Clint Eastwood celebrated his daughter's wedding this weekend, according to a number of news sources. His daughter, Alison Eastwood, married Stacy Poitras — an outdoorsy, lumberjack archetype. Mr. Poitras is known for making sculptures with chainsaws.

Poitras decided to ask Mr. Eastwood, the star of shoot 'em up movies like "The Good, the Bad, and the Ugly" and "Dirty Harry," for his daughter's hand in marriage.  No report published about the wedding so far has failed to include, usually as the article's conclusion, Eastwood's response.
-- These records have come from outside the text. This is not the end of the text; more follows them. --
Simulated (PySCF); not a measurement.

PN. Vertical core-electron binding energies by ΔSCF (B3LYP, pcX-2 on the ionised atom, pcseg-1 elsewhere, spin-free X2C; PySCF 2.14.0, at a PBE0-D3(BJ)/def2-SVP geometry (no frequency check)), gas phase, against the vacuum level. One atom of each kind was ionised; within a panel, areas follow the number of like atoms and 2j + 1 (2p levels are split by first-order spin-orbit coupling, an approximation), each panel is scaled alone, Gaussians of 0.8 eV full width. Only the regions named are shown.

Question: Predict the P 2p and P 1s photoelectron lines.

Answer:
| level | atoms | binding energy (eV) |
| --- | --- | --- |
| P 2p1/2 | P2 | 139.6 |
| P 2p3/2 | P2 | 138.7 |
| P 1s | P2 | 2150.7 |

"He looked at me for four or five seconds, which felt like 15 minutes, and then he said, ‘You’re going to have to take that up with her,’” Poitras told Westlake magazine last year. “I said, ‘Is that a yes or a no?’ And he said, ‘That’s a yes,’ and he shook my hand.”

With marriage customs constantly in flux, the tradition of asking a father for his daughter's hand in marriage seems unshakable. But is it? 

A study reported by The Associated Press in 2007 showed that 73 percent of men said asking a father's permission to marry his daughter is necessary while 68 percent of women said it was not necessary to ask their fathers. 

A report published in The Christian Science Monitor in 2003 describes the changes that popping the question to the wife-to-be's parents has gone through over time.

While some couples interviewed, regardless of age, considered the question a legitimate step in the marriage process, others considered it a formality, they rejected it outright, or, within the context of divorce, multiple parental figures, and changing gender roles, confusing. 

Tom Branigan, a public-relations executive in Whitefish Bay, Wis., estimates that only 35 or 40 percent of his friends posed the question to their future in-laws. "That's a shame," he says. "That action says to the family of your bride-to-be, 'I want to be part of this family, and I want to build a relationship.' It also lets them know that it's important to me that you agree that we are a good match."

...

[M]any men are no longer very concerned about the answer. 

"It's been about 50 years since Dad held the ultimate veto power,' says Lisa Daily, author of "Stop Getting Dumped!" a dating book. 'Today, if the father says no and the daughter says yes, the marriage (minus Dad) is likely to go forward."

Other couples reject the idea of seeking parental approval. John Potter of Maplewood, N.J., and his wife were 26 and living on their own when they married in 1990. "I did not ask for permission first," he says.

In an age of divorce, seeking permission can get complicated. One woman recalls that her boyfriend asked both her father and stepfather. In another sign of changing times, Justina Grubor of Takoma Park, Md., proposed to her boyfriend, Dennis Fleming. "I didn't ask his mom first," she says.

So while we celebrate the wedding of Eastwood's daughter, and applaud the courage shown by Poitras to ask a man who often seems like the gritty, conservative characters he portrays on the big screen, perhaps the custom should be followed through on a case-by-case basis.

But if the potential father-in-law is the "Man with No Name," yeah, you should ask.